The study also explored the impact of fracking in five other areas: geology and earthquake activity; land resources; air quality; the economy; and society. It found generally positive results for each.

However, in a sixth category, transportation, the report found that fracking produced a surge of trucks, damaging pavement at an estimated cost to state taxpayers of $1.5 billion to $2 billion per year.

Even so, the study concluded that fracking adds $473 billion to the Texas economy and created 3.8 million jobs.

This isn’t the first study this year that found that fracking is safe for the environment.

The radically leftist National Public Radio reported on another study out of Duke University earlier this year:

Fracking the Marcellus Shale did not pollute groundwater in northwestern West Virginia, but wastewater spills did contaminate surface water, according to a new study from Duke University.

[…]The study was unique in that it monitored drinking water wells and surface water over three years, a longer time period than previous research on the impact of fracking on drinking water. The study also used multiple methods of determining the source of the pollution, and was able to draw on baseline water quality data.

“Based on consistent evidence from comprehensive testing, we found no indication of groundwater contamination over the three-year course of our study,” said Avner Vengosh, professor of geochemistry and water quality at Duke’s Nicholas School of the Environment. ”

[…]The peer-reviewed study was published recently in Geochimica et Cosmochimica Acta, a European journal.

[…]Vengosh said the baseline data, gathered from drinking water wells before shale gas drilling occurred nearby, boosts their confidence in the results. A total of 112 water wells were sampled over three years, with 20 sampled before drilling or fracking occurred.

Now, I know that Democrats will not like this study, but the study was rigorous and thorough:

David Yoxtheimer, a hydrogeologist with Penn State’s Marcellus Center for Outreach and Research, who was not involved in the study, said the report is comprehensive in that it used a number of different tools to determine the source of contamination.

“This is a good example of an objective study,” said Yoxtheimer. “They kept their scientific glasses on and looked at it objectively. It’s the type of science we need more of out there. Collect data without motive and come back and report.”

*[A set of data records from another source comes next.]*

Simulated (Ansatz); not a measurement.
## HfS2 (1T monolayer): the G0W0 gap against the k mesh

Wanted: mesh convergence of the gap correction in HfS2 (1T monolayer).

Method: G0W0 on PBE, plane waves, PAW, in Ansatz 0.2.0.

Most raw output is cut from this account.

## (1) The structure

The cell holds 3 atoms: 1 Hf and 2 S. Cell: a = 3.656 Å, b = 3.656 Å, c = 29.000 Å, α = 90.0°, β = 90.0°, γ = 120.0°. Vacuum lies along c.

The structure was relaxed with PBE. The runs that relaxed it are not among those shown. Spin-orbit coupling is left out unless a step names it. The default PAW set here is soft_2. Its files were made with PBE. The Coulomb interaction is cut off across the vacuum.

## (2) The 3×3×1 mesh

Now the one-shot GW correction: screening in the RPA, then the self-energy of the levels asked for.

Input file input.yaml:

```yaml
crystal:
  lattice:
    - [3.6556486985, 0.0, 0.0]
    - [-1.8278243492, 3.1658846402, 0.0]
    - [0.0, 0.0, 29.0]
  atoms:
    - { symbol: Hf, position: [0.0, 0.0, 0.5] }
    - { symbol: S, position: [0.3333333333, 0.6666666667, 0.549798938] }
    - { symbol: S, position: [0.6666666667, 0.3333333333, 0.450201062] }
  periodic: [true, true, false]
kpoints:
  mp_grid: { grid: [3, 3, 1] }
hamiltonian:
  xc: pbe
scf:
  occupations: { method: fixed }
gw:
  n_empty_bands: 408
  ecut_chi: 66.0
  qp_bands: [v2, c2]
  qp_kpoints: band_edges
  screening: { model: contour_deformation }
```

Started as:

Prior to this study, we had a peer-reviewed PNAS study:

Now comes a study, conducted by scientists at the University of Texas and published in the Proceedings of the National Academy of Sciences — and co-financed by one of the highest-profile environmentalists in the country — that shows much smaller amounts of methane emissions associated with fracking, far less than environmentalists and the Environmental Protection Agency have contended.

[…]The study, billed as the first to measure the actual emissions of methane from natural gas wells, finds these emissions were, in some cases, only about 2% of the most recent national estimate by the EPA in 2011. An upcoming EPA rule, effective January 2015, requires all methane to be captured when liquids are removed after drilling.

[…]“For those wells with methane capture or control, 99% of the potential emissions were captured or controlled,” the study notes.

[…]Thanks in large part to fracking, energy-related carbon dioxide emissions in 2012 were the lowest in the U.S. since 1994, at 5.3 billion metric tons. With the exception of 2010, emissions have declined every year since 2007.

Prior to that study, there was this report from the far-left EPA, also reported in the radically leftist National Public Radio.

Excerpt:

The Environmental Protection Agency says it finds no evidence that hydraulic fracturing — better known as fracking — has led to widespread pollution of drinking water. The oil industry and its backers welcome the long-awaited study while environmental groups criticize it.

“We found the hydraulic fracturing activities in the United States are carried out in a way that has not led to widespread systemic impacts on drinking water resources,” says Tom Burke, Science Advisor and Deputy Assistant Administrator of EPA’s Office of Research and Development. “In fact, the number of documented impacts to drinking water resources is relatively low when compared to the number of fractured wells,” he adds.

The EPA’s draft assessment was conducted at the request of Congress. “It is the most complete compilation of scientific data to date,” says Burke, “including over 950 sources of information, published papers, numerous technical reports, information from stakeholders and peer-reviewed EPA scientific reports.”

Fracking reduces air pollution and lowers energy costs for consumers and businesses that employ consumers. What’s not to like? People on the political right like fracking, because they are aware of the science in these studies. People on the left hate science, and so they hate fracking. They don’t let science inform their views.